The Portuguese data protection law implementing the European Union’s General Data Protection Regulation (GDPR) published on August 8, 2019—more than 15 months after the GDPR became effective. The GDPR sets certain standards and baselines but leaves the responsibility to each Member State to implement their own compliant law. Portugal is the third-to-last Member State to update its national data protection laws to comply with the GDPR. 

The law applies to the processing of all personal data carried out in Portugal, “regardless of the public or private nature of the controller or the processor,”[1] and including public interest missions. It may also apply to data processing outside of Portugal when the processing is performed for an entity in Portugal or affects individuals in Portugal.  

The law lays out “[v]ery serious offenses,” which include processing personal data without consent or otherwise in violation of certain provisions articles of the GDPR, charging unreasonable fees to provide information under article 12 of the GDPR, and refusal to provide information collected on an individual. The law includes data retention periods based on the type of data. The right to be forgotten may only be exercised after the end of the retention period.

Penalties range between €5,000 to €20,000,000, or 4% whichever is greater, on companies and a maximum penalty of €500,000 for a natural person. In determining fines, the data protection authority considers at least three factors: the economic situation of the violating entity, the continuing nature of the infraction, and the size of the violating entity.

Notably, the law allows for liability of corporate officers. Article 46 states that “any person” who uses the data for reasons other than that for which it was collected can be punished with up to one year’s imprisonment. Further, the law specifies that “[a]nyone who, due to professional confidentiality legal obligations, without legal grounds and without proper consent, discloses in whole or in part personal data” can also face up to one year in prison, and doubles that for data protection officers or those seeking illegitimate personal gain.

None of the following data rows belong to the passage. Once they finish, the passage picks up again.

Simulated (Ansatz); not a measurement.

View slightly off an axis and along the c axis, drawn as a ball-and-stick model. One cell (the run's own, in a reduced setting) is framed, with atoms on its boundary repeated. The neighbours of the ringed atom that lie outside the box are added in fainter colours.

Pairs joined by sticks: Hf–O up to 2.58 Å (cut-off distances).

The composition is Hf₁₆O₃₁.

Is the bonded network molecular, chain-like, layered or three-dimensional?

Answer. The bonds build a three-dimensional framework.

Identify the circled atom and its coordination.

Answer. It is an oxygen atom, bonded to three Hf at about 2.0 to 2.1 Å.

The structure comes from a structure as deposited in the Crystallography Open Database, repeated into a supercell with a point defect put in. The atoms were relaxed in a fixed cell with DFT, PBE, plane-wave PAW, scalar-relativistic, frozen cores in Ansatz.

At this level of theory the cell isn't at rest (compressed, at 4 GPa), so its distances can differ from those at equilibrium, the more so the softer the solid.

Tip: Given the evolving international data protection laws, companies should understand what data their websites collect and identify the global privacy laws that may be triggered.

 

[1] English translations come from a translation found at https://www.servulo.com/en/knowledge/Last-but-not-least-Portugal-has-finally-implemented-legislation-for-the-execution-of-the-GDPR/6633/

This entry has been created for information and planning purposes. It is not intended to be, nor should it be substituted for, legal advice, which turns on specific facts.